The new flat rate state pension – will you benefit?

You can now get a pension forecast  for the new flat rate state pension if you are 55 or over.  This has recently become available as the government has widened the access to this service.  You can go on line or contact the department of work and pensions by phone (tel 0845 3000 168) and request a state pension forecast.  The website is www.gov.uk/state-pension-statement.   It’s important to get an idea of your state pension entitlement as  it has also been recently reported that many people will not get the full amount of flat rate state pension.  The new flat rate pension will be between £144 and £155 per week.  For those approaching retirement, even if they are 10 years away it is important to have an idea of how much core, guaranteed income you might be entitled to at retirement.  This enables you to consider the situation with private pensions, in terms of funding and pension benefits.

In order to qualify, you need to have made full national insurance contributions for 35 years.  You can voluntarily pay national insurance if  you haven’t got enough qualifying years to get the full state pension.  If you have contracted out of the second tier state pension during your working lifetime this might also  reduce the amount of flat rate pension to which you are entitled.   You may have forgotten or not been aware of periods of your working life when you were contracted out and this will affect your entitlement.  If you were a member of a final salary scheme then it’s likely that you were contracted out.  If you were a member of a group money purchase pension scheme then it is likely that you were contracted in although there were some schemes that contracted out.  Contact the HMRC helpline (tel 08459 150150) for information on your contracted out service.
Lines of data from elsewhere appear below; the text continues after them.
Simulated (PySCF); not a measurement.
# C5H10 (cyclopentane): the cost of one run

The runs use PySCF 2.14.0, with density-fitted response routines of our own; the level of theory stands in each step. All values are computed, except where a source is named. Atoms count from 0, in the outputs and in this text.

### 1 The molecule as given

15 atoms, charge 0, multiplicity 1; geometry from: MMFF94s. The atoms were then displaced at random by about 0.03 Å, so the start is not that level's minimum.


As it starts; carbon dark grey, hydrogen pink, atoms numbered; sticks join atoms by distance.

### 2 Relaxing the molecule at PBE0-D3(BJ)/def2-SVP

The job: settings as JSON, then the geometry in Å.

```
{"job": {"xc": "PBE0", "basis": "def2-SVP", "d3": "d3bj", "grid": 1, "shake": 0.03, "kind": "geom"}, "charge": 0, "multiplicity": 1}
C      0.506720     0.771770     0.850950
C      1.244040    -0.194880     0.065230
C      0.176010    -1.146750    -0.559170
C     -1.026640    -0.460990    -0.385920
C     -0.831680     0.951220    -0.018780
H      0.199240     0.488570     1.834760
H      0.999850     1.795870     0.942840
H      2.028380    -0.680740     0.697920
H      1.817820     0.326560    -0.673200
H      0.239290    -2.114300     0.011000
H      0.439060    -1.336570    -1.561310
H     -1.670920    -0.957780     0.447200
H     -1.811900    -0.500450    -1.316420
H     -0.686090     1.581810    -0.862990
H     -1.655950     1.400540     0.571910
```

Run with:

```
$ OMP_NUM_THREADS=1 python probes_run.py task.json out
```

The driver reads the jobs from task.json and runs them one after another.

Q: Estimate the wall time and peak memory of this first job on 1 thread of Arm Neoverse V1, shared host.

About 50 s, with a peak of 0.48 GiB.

In order to qualify, you need to have made full
national insurance contributions for 35 years

Contracting out means that you may well have a pension pot which was formerly earmarked as protected rights.  These funds are now much more flexible in terms of pension benefits than they once were, and  they do have the advantage that you can access the pension benefits from age 55, take tax free cash and or income from the fund  from that age and also from April, you will have full access to the fund (less any tax liabilities).  Under the new pension rules you could also leave former protected rights pension pots to beneficiaries (tax free if you are under 75).   State pension benefits will become available  for most people a lot later and for some, especially women,  the state pension date has moved  into the future over the past few years.

The government has planned for an opportunity to top-up the state pension for those who are either existing pensioners or those who reach state pension age before 2016.  Those eligible must have an entitlement to a UK state pension.  There is an intention to introduce Class 3A national contributions in October 2015  and the scheme will be available for a limited time only.   Obviously, there’s an election coming along so there might be uncertainty with this and its worth considering the cost of the top-up, your health and whether you have a spouse to leave some of the pension to on death.   Also there’s the thorny issue of state pension increases in the future.  At the moment, there’s the triple lock guarantee.  However, this is deemed to be expensive and might not survive into the next government.  In fact, on the political front there’s strong debate about where resources should go in the future.  Should pensioners and soon to be pensioners benefit from tax relief on contributions, tax free cash, free TV licences, help with fuel bills – or instead should this be targeted on the younger population who have to shoulder university fees, low wages and unaffordable housing. There’s a lot of political debate on this issue and the answer will only become a lot clearer after the May election.